In recent years, the likes of Steven Levitt and Tim Harford have turned to narrative in order to convey the wonder of their discipline to a wider public, and to some extent, they’ve succeeded. Harford in particular has made economics popular, both through his column in the FT and the books he’s written. However, even so gifted a writer as he struggles against a moving story.
In The Undercover Economist, to take one example, there’s an outstanding chapter called “How China Grew Rich.” In it, Harford seeks to explode the widespread view that sweatshops in developing countries are bad for the poor and ought to be boycotted because they’re oppressive, unsafe, and unsanitary. His argument is nothing more and nothing less than the accepted view among economists across the spectrum, from Paul Krugman to Tyler Cowen to Steven Horwitz. Matt Zwolinski usefully summarises Harford’s case.
However, no matter how clear and reasoned is Harford’s account of China’s path to prosperity, it cannot compete with the picture above, which takes a moving annual narrative and condenses it into a one-shot visual grab of staggering power (see the full image here).
If you’re going to win an argument or persuade someone to your point of view, it helps if you can tell a story. And by this, I don’t mean any old story, but the sort of story that keeps you awake at night, or makes you cry, or makes you afraid to turn the page because you’re worried that one of your favorite characters will get killed.
Scientists learnt long ago that elegant equations and mathematical proofs bought them nothing in the way of public approbation, so those scientists with a flair for language turned to the writer’s craft, to narrative. Richard Dawkins, for example, has written beautifully and movingly about his discipline, often in books selling hundreds of thousands of copies.
Social scientists and lawyers have been much slower to master narrative. People unaware of British intellectual history often think economics is called “The Dismal Science” because economists are boring—the academic and public policy equivalent of accountants in the private sector. Lawyers have less excuse, as people with the best results in languages at school often choose law.
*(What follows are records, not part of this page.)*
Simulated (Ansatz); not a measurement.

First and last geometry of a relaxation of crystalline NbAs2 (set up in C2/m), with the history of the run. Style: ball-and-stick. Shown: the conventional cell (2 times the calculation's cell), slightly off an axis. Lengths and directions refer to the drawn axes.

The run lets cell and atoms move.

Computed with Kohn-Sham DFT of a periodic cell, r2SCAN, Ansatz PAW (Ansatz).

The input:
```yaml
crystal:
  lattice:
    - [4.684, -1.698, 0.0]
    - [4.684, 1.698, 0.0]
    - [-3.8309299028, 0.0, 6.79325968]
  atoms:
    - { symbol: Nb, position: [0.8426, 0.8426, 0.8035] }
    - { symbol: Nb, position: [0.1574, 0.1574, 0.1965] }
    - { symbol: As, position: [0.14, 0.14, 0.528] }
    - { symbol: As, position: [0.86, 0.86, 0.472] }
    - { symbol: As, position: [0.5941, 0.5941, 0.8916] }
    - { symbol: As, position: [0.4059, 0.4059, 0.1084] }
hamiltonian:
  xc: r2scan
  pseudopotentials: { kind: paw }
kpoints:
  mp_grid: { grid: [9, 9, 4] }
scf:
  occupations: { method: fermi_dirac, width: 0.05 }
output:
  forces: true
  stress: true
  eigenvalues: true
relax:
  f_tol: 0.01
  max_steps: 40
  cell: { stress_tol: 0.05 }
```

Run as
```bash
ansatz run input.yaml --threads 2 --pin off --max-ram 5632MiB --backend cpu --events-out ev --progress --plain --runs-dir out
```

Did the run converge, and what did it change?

Andrew Norton sums up our preference for storytellers when commenting on a list of Australia’s “top public intellectuals,” and hazards a guess as to why this is the case:
The human brain is surprisingly bad at remembering numbers, and struggles to recall or even understand the analytical arguments that flow from them. Narrative is our more natural mode of understanding, and people respond better to thinkers who use it to convey their message. Similarly, right and wrong in the moral sense is something that people sense and respond to from a very early age, while right and wrong in a mathematical sense is hard to acquire and rarely provides conclusions that resonate.
The economists and mathematicians—with their numbers and graphs—may be right, but that picture is devastating, and cannot be gainsaid.